Tuesday, December 14, 2010

Remembering Adelia was more than a book to me

Oh it is a busy time of year! I hope you too are enjoying the myriad delights of the holiday season. I do more and more each year. I think it's because I value my family and my friendships, new and old, more deeply than I did when I was younger. I love giving gifts, cards, and coming together for parties and meditations for the new year.

I was drawn to Kathleen Tracy's book "Remembering Adelia" the first time I saw it. In glancing over it I saw that  it was a book of small quilts with patterns and diary entries written by a young woman named Adelia, set in mid-19th century.  I set it aside to read nearly a year ago. During a recent rain storm
I read the book.  It's an easy cozy read in one sitting. The diary narrative of Adelia Thomas is real. She was  a young woman living in the year 1861 in northern Illinois.

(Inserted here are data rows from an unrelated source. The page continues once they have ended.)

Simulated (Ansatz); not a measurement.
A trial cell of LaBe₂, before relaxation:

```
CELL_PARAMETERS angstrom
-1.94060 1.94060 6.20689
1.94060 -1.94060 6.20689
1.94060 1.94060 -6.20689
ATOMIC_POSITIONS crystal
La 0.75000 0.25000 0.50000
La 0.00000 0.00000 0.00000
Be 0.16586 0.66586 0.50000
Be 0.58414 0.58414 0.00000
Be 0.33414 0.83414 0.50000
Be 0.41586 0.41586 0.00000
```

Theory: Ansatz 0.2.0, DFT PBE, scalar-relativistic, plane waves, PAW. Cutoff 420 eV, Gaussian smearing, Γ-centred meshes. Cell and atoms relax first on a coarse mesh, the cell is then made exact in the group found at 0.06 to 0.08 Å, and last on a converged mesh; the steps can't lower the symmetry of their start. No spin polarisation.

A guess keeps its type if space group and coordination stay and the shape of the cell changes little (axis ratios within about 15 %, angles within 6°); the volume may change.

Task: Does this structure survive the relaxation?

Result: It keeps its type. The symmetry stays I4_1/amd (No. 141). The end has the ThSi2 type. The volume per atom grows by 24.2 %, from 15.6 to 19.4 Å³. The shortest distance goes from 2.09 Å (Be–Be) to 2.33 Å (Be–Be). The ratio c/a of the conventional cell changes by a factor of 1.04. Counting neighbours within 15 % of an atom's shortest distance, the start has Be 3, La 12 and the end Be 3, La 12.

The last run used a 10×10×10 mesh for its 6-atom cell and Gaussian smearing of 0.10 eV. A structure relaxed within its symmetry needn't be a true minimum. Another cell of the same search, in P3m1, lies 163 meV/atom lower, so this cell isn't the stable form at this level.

My eyes lit up and my jaw dropped by what I discovered!! I grew up and still have dear friends in the same towns  Adelia writes about in her diary. There are also original photographs of the countryside, houses and people living  there in the later part of that century.

It's unique  for this to happen when I'm reading a quilt history book. These are not historically important places today or then. I was born in Minneapolis and raised in the northwestern suburbs of Chicago until I left for collage after high school and to live out west.

Adelia lived in the town of Woodstock, IL, which I have only visited a few times, but it is the other towns that she and her family visited frequently that were my stomping grounds and may be yours too: Des Plaines, Algonquin, Elgin, St. Charles,  Chicago's Michigan Avenue and State Street, and Park Ridge, where she raised her own family years later. Oh the memories!  Dear friends and family are still there  and new memories are made there because of their children growing up in the same towns.

Although the year of diary entires is during the start of the Civil War as Adelia's male friends and family were leaving for military duty and there was change and sadness in her life, the book was a joy to read for me and I think you would also enjoy it if you like diaries of 19th century women who quilt!!

The quilts Kathleen shows are scrappy style made from reproduction fabrics. She picked patterns with significance to the time period.  The quilts are adorable ranging from doll to lap size with fourteen patchwork and two applique quilt patterns and housewif and journal cover patterns.

This is a pattern and story book of historical relevance a beginner would enjoy as much as the more advanced  quilt history enthusiast. I think it would be a lovely gift for a friend, daughter, or yourself, OR for someone who lives in Illinois.

I know there are other diary inspired quilt books with patterns, including Kathleen's first book on Prairie children quilts. If you have a favorite, please tell us about it, the title, author and what you liked about it, or what made it stand out for you. I'd like to have a list handy and I'm thinking some of you would too.

Please post your comment on the blog by clicking here http://www.quiltersspirit.blogspot.com/  and scrolling down to the comments box, or clicking on the word comments. You can read about others favorite diary books there too.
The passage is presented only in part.